There is a common theme running through this and other recent space policy
studies. In the words of the commission report, "the security and economic
well being of the United States and its allies and friends depends on the
nation's ability to operate successfully in space." This is clearly a valid
conclusion, but one that has seemingly not yet made much of an impression on
the public's consciousness. The availability of the many services dependent
on space systems appears to be taken for granted by the public. However, if
space capabilities were denied to the U.S. military, it would be impossible
to carry out a modern military operation, particularly one distant from the
United States. The civilian sector is equally dependent on space.
Communication satellites carry voice, video, and data to all corners of Earth
and are integral to the functioning of the global economy. The commission
noted that failure of a single satellite in May 1998 disabled 80 percent of
the pagers in the United States, as well as video feeds for cable and
broadcast transmission, credit card authorization networks, and corporate
communication systems. If the U.S. GPS system were to experience a major
failure, it would disrupt fire, ambulance, and police operations around the
world; cripple the global financial and banking system; interrupt electric
power distribution; and in the future could threaten air traffic control.


A space Pearl Harbor?

With dependency comes vulnerability. The U.S. military is certainly more
dependent on the use of space than is any potential adversary. The question
is how to react to this situation. The commission notes that the substantial
political, economic, and military value of U.S. space systems, and the
combination of dependency and vulnerability associated with them, "makes them
attractive targets for state and nonstate actors hostile to the United States
and its interests." Indeed, it concluded, the United States is an attractive
candidate for a space Pearl Harbor: a surprise attack on U.S. space assets
aimed at crippling U.S. war-fighting or other capabilities. The United States
currently has only limited ability to prevent such an attack. Given this
situation, the report said, enhancing and protecting U.S. national security
space interests should be recognized as a top national security priority.

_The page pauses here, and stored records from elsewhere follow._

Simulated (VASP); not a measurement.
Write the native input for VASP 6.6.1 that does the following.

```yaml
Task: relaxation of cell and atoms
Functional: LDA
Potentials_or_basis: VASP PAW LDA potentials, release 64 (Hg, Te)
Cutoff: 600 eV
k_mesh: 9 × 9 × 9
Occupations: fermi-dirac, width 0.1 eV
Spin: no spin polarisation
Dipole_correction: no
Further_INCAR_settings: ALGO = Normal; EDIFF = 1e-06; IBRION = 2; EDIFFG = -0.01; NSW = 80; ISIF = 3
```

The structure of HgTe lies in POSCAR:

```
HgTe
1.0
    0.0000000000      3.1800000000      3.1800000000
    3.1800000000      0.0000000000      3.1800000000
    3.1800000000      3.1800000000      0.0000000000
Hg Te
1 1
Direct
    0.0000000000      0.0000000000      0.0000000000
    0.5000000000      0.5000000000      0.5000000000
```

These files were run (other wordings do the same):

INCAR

Rumsfeld's appointment as defense secretary makes it likely that this
recommendation will at a minimum be taken seriously. Yet there is a curious
lack of balanced discussion of its implications. Although the increasing
importance of space capabilities has received attention from those closely
linked to the military and national security communities, it has not yet been
a focus of informed discussion and debate by the broader community of those
interested in international affairs, foreign policy, and arms control. Of the
13 commission members, 7 were retired senior military officers, and the other
members had long experience in military affairs. In preparing the commission
report, only those with similar backgrounds were consulted. Without broader
consideration of how enhancing space power might affect the multiple roles
played by space systems today, as well as the reactions of allies and
adversaries to a buildup in military space capabilities, there is a
possibility that the United States could follow, without challenge, a
predominantly military path in its space activities.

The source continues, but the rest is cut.